The irony surrounding Charles I and Oliver Cromwell cracks me up. It’s almost as funny to me as King Henry the 8th. I love that we have memes to express the humor of history (among many other subjects). 🙂
If you have some older tech-savvy students, maybe you could assign them a project of creating their own humorous history meme based on something they learned this week!
Religion/ Math/ Language Arts
Get started on a new fun pack this week, featuring Saint Margaret Mary Alacoque.
- Print the triangle banner for the 9th commandment this week and add it to your garland!
- Get out of your chair this week with some math exercises! Use your body bending at the hips to form the three different types of angles. Sit strait up with your back against the wall to be a right angle, bend towards your feet to become acute, lean back to be obtuse!
- It may not be cold enough for you to have snow yet, but you can practice your angles with DeceptivelyEducational’s post about angles in snowflakes. I think this looks pretty fun!
- Here is a free preposition worksheet to print!
- Play Hide-and-go-seek this week and talk about all the prepositions! Have your students write at least one sentence describing where they hid and underline the preposition: Emma hid under the table. John hid behind the curtain. Brian hid inside the toy chest.
- You can always check out my ideas from Y1W10 and Y2W10 since Language Arts reviews the same 8 parts of speech every year!
- If you don’t have any of these Musician books by Opal Wheeler, you should consider adding them to your collection. He has several that fit in with the various tours of CSH, including one on Mozart: Mozart, The Wonder Boy.
- Learn about Rembrandt with this 4minute video. It gives a brief bio and shows many of his famous art pieces.
- Here are the flashcards for this week’s Classical Roots!
- I don’t know that Monty Python meant their music to be used for homeschooling, but their song about Oliver Cromwell is quite funny and informative. Watch it and decide if you think your students would appreciate it.
- Here is a 2minute biography about Oliver Cromwell. It’s a lot of information, told really fast.
- Do you have a St. Vincent de Paul society at your local parish (or one nearby)? Find out when they meet, and ask the person in charge if your students can talk/meet with them. Have your students learn what your local society has done in the past and has planned for the future. If your students are old enough, encourage them to get involved and help out!
- St. Vincent de Paul was known for reaching out to the poor. If you have wanted to see if your students would be helpful in a soup kitchen or shelter- this would be a good week to try it out. Find out where you can volunteer in your city to help those less fortunate. Make sure you document the activity- you can pull the pictures out later this year when you talk about Works of Mercy!
- If your students are too young for soup kitchens and shelters, consider assembling some blessing bags to hand out when you drive by or pass someone who may be in need. I like the idea of doing this as a gift to Jesus at Christmas, but you can make these anytime of the year.
- As you teach about the Taj Mahal this week, use the coloring pages at Activity Village! They have an easy one for younger kids and and more detailed one for older kids.

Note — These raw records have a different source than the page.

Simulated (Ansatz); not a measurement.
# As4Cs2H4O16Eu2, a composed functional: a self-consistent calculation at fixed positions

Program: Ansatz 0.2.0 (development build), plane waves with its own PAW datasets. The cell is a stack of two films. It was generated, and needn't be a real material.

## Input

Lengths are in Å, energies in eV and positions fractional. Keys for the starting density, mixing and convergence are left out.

- Or if you’re more ambitious make a paper model of the Taj Mahal with this printable. (I’d use cardstock)
- This short video shows several pictures of the North American Martyrs and is only 2 min long. You can also listen to this 1.5min sound clip which is a pretty good and concise description of the North American Martyrs.
- A great book for learning more about Saint Isaac Joques aimed at the grammar aged student is Saint Isaac and the Indians by Milton Lomask. These martyrs experienced some really terrible torture, which is not described in lots of detail since this book is aimed for younger students. It does describe some of what they went through, but be aware that the real deaths of these martyrs were far more gruesome than this book relays (which I think is fine for a book aimed at children).
- Cape town was settled by the Dutch as a good in-between for ships to restock and rest on-route to India for trading. Discuss this week what settling this area might have been like. What would your students do first if they had to settle a new land? Build shelter, grow food, meet the indigenous people?
- This week, we start learning about South America! Get started on your South America Lapbook!
- Find the South American features on your World Map and label them with dry erase markers.
- Look up information about some of the features and fill out a Geography Brochure Printable about your favorite place!
- Here’s a great youtube video about the types of mountains with animations on how they were formed and examples of each type. It fits perfectly with this week’s science!
- Here is link to a cute ‘experiment’ you can try where you make mountains out of graham crackers and whipped cream.
- If you don’t want to do the above experiment, just have fun making mountain themed food this week. You could make some sugar cookies that look like mountains (just use a triangle cookie cutter), or make a mountain range from strawberries, make shepard’s pie with a mountain of mashed potatoes on top… really you can make any food mountain-themed. To go above and beyond, make these amazing cookies!
- If you live near mountains, take a field trip! Go for a hike and learn about the mountains closest to you. Do some research and learn how your mountains were made, how old they are, where they are etc. Write a report, take some pictures, or draw some illustrations of your mountains.
- Find some famous mountains on your world map this week. Label them and add their height. What is the tallest mountain in the world? Which is the tallest volcanic mountain?